There’s not a single NHL team that would tell you its success or failure last season was primarily or even significantly due to the identity of its captain.
Florida didn’t win the Stanley Cup solely because of Alexander Barkov’s captaincy. Edmonton didn’t lose Game 7 because Connor McDavid didn’t wear the C effectively.
It’s all window dressing, folks.
If wearing the C was ever truly a big deal in the league in terms of influencing a team’s success, it was a long, long time ago. It’s purely symbolic today, or at most one small part of the complicated overall construction of a team.
So the fact that Auston Matthews is about to take over from John Tavares as the Leafs captain is unlikely to alter the arc of the team’s future on its own. That won’t stop some from treating it as such. But to the hockey team? This won’t decide whether the team gets out of the first round next spring. It won’t even be a minor factor. Matthews’ teammates, you can bet, would just be thrilled if he scored 69 goals again.
That, naturally, won’t stop folks from making a big fuss over it, and to be fair, this period between the end of the Summer Olympics and the first week of September is likely to be one of the least newsy times of the 2024 sports calendar. Thank goodness for stories like Nathan Rourke going back to B.C., or for the raid by the St. Louis Blues on the depth chart of the Oilers.

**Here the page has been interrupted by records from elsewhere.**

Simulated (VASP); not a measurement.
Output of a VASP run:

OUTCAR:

Matthews getting the captaincy of the Leafs is a less impactful story than either of those. But because it’s the Leafs, it will be treated as a big deal and, of course, a stick with which to beat the perennially underachieving hockey club. It was no surprise some of the early reaction was to question whether this was all disgraceful treatment of Tavares, or to suggest this superficial move was the sum total of GM Brad Treliving’s team-improvement efforts over the off-season.
Let’s be clear on the latter issue. This is the kind of move you make when you’d like to make a very good team better but the combination of salary cap considerations and the absence of available impact players from other teams make major improvements virtually impossible.
So, you fire a pretty successful coach and bring in a new one with a Cup-winning resumé. You sign a gritty veteran defenceman to a contract that he’ll never be able to live up to in full. You keep Max Domi because he’s popular and versatile, sign the very average Oliver Ekman-Larsson because he just won a Cup with the Panthers, and anoint youngster Joseph Woll as the latest saviour between the pipes.
Finally, you name a new captain. None of these moves will reduce the irritation of those who were convinced the team should have been torn up after losing Game 7 to Boston last spring. Moreover, you cannot argue the Leafs are a better team talentwise now than they were back then. To be better, they’ll need youngsters like Fraser Minten and Easton Cowan to be ready for full-time NHL duty, Woll to be healthy for more than three weeks at a time and Mitch Marner set to be the player he was before last season.
The changes the Leafs have made this off-season, including transferring the “C,” amount to a different look for the team. Nothing more, nothing less.
The Tavares question, meanwhile, is an interesting one. He arrived in 2018, became captain the next season and has pretty much played his heart out ever since. His biggest challenge has been that his numbers haven’t matched his $11-million (U.S.) annual stipend.
Tavares hasn’t been a bad captain. He’s been reliable and effective. But it’s hard to be known as a good or great captain when the team doesn’t succeed in the post-season.
Passing the captaincy to Matthews is, quite possibly, the first step in a larger plan to keep the 33-year-old Tavares as a Leaf beyond the expiration of his contract this season, and in a more comfortable position for an aging player. Take away the glare of the captaincy and assume that if he wants to stay a Leaf, he’ll do so at a much lower salary, and the fit suddenly seems a lot better. Nearly perfect.
Remember, Tavares only got the captain’s job because Matthews, then 22, got himself into an embarrassing off-season scrape in Arizona back in the summer of 2019.
Five years later, Matthews has three times been the NHL’s best goal scorer and once been the MVP of the entire league. He’s Toronto’s best and most productive player. He’s unique among the NHL’s top offensive players because he’s very strong in his own zone. He can lead by example.
Can Matthews be better? Likely not as an individual, but he can be perceived to be better if the team generates more post-season success. And that’s what this is all about. Perceptions. And changing the conversation.